(thesis 3/4) An interpreter for Spatial

Posted on August 16, 2017 by Ruben Fiszel

About

This post is the part III out of IV of my master thesis at the DAWN lab, Stanford, under Prof. Kunle and Prof. Odersky supervision. The central themes of this thesis are sensor fusion and spatial, an hardware description language (Verilog is also one, but tedious).

This part is about the spatial language and the development of its interpreter.

An interpreter for Spatial

Spatial: A Hardware Description Language

Building applications is only made possible thanks to the many layers of abstractions that start fundamentally at a rudimentary level. It is easy to forget how much of an exceptional feat of engineering is running an application.

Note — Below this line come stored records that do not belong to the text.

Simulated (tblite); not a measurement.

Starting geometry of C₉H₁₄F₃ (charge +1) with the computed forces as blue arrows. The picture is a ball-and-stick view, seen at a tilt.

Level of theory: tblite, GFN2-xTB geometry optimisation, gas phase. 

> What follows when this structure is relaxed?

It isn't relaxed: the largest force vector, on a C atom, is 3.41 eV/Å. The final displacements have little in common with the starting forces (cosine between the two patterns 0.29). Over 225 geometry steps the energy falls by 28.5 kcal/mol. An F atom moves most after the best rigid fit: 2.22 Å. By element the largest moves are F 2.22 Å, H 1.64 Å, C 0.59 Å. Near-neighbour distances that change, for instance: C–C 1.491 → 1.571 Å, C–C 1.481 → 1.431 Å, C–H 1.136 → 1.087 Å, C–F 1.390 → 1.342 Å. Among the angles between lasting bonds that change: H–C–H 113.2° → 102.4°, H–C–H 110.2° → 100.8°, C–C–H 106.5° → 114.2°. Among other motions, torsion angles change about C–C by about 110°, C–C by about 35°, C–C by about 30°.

An Hardware vs Software abstraction layers overview

An Hardware vs Software abstraction layers overview

An Hardware Description Language (HDL) is used to describe the circuits on which applications run on. A Software programming language describe the applications themselves (imperative languages focus on the how, and functional programming languages on the what). Fundamentally, their purpose is different. But with a sufficient level of abstraction, they share many similarities.

c := a + b would translate in software by an instruction to store in the memory (stack or heap) the sum of a and b, stored themselves somewhere else in memory. In hardware, depending on whether c represents a wire, a register, a memory location in SRAM or DRAM, the circuit is changed. However, from the user perspective, the source code looks the same. One could think that it would be possible to write Hardware exactly the same way as Software, but this is delusional. Some concepts are tied to the intrinsic nature of Hardware and hopelessly inexpressible in the world of Software. A DSL that would abstract away those differences would result in a great loss of control for the user. Nevertheless, with the right level of abstraction it is possible to at least bridge the gap to a level satisfying for both the Software and Hardware engineers. This is the motivation behind Spatial.

Spatial is hardware description language (HDL) born out of the difficulties and complexity of designing Hardware. An HDL compiles to Register-Transfer Level (RTL), an equivalent to assembly in the software world. Then the RTL is synthesized as Hardware (either as Application-specific integrated circuit (ASIC) or as a bitstream reconfiguration data). The current alternatives for HDLs available are Verilog, VHDL, HLS, Chisel and many others. What sets apart Spatial from the crowd is that Spatial has a higher level of abstraction by leveraging parallel patterns, abstracting control flows as language constructs and automatic timing and banking. Spatial targets “spatial architectures” constituted currently of the Field-Programmable Gate Array (FPGA) and a Coarse Grain Reconfigurable Arrays (CGRA) developed also by the lab, Plasticine. Chisel is actually the target language of Spatial for the FPGA backend. Parallel patterns and control flows are detailed in Part IV.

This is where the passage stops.